Part One of Four:
Assuming relatively realistic and probable space travel.
Assuming that humans will eventually be able to build spacecraft that can accelerate to speeds of 0.001 to 0.1 of the speed of light, and decelerate at the end of their voyages, it should take those spacecraft about 10 to 1,000 years to travel one light year.
Assuming that humans can colonize star systems without habitable worlds by building space habitats, and that the average star has several star systems with 10 light years, and a voyage of 10 light years taking 100 to 10,000 years is the maximum length, a world will colonize all the star systems with 10 light years within 100 to 10,000 years of sending the first colony ships.

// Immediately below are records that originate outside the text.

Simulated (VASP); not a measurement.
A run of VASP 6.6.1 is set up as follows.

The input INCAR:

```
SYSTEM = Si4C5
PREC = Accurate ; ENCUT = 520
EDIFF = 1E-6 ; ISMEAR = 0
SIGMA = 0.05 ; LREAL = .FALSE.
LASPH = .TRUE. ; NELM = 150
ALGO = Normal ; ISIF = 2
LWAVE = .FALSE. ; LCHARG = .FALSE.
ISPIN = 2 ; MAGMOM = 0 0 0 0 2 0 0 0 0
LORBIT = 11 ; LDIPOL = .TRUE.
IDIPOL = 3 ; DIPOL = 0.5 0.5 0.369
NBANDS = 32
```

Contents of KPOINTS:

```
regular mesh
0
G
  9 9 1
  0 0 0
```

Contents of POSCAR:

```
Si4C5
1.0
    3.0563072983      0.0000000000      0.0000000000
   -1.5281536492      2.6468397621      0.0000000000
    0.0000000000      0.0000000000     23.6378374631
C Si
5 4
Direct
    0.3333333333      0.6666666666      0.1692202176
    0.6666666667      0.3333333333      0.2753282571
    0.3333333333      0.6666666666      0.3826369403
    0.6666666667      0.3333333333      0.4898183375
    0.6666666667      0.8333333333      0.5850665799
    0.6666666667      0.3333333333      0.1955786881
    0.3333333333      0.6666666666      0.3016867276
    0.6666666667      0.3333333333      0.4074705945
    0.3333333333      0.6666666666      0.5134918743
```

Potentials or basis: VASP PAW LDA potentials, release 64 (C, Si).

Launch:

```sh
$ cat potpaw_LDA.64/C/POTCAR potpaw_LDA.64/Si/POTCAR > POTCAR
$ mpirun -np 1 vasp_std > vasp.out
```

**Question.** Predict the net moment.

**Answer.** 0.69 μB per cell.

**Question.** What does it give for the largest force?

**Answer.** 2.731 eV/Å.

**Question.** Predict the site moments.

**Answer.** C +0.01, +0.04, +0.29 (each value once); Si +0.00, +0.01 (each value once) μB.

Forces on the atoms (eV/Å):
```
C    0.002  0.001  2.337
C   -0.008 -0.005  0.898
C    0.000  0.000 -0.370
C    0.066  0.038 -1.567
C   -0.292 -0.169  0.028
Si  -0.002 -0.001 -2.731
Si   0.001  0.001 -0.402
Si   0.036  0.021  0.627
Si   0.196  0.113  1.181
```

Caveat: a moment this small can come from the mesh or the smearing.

Assuming that it takes 100 to 1,000 years for each colony system to become populated and adanced enough to send out colony ships of their own, a world should colonize all the stars within 10 light years within about 200 to 11,000 years after being colonized.
Thus humans would be able to spread across the galaxy at the rate of 10 light years every 200 to 11,000 years, at an average speed of 0.000909 to 0.05 times the speed of light, and thus spreading at an average rate of 0.000909 to 0.05 light years per year.
Since the farthest parts of the galactic disc are probably much less than 100,000 light years from Earth. at that rate it should take less than 2,000,000 to 110,000,110 years to colonize the entire galactic disc of the galaxy.
But it would be impossible to colonize those parts of the galactic halo where the density of stars is low enough that most stars are more than 10 light years from their nearest neighbors. Thus it would be impossible to reach most or all of the globular star clusters and most or all of the small satellite galaxies of the Milky Way Galaxy, let alone more distant galaxies in the local group like the Andromeda galaxy, let alone galaxies tens or hundreds of millions of light years away, let alone galaxies billions of light years away.
Assuming much faster and less probable space travel.
But if humans are able to built spaceraft which can travel much faster than 0.001 to 0.1 times the speed of light, and/or are able to build spacecraft capable of deliving human colonists to distant stars after voyages much longer than 100 to 10,000 years, humans could spread much faster and reach much more distant locations within a single voyage.
Thus humans might be able to spread from star to star even among the widely separated stars in the halo of the Milky way Galaxy, and thus reach globular clusters and even the small satellite galaxies.
Assuming the space travel capabilities in the original question.
And if humans develop spacecraft which can travel at almost the speed of light, so that time dilation slows down time aboard the ships to a tiny fraction of the passage of time in the outside universe, a ship could travel 100,000 or 1,000,000 light years in only a few decades of ship's time, and humans could conceivably spread from galaxy to galaxy. Thus humans could conveivablye reach every galaxy which is not so far away that it is receding faster than light, or faster than the very close approximation to the speed of light which such ships could achieve.
So humans could probable colonize every galaxy that is now no more than a few tens of billions of light years away.
And if it ever becomes possible to build ships with Alcubierre drive or some other form of faster than light travel, the sky will be the limit, as the saying goes.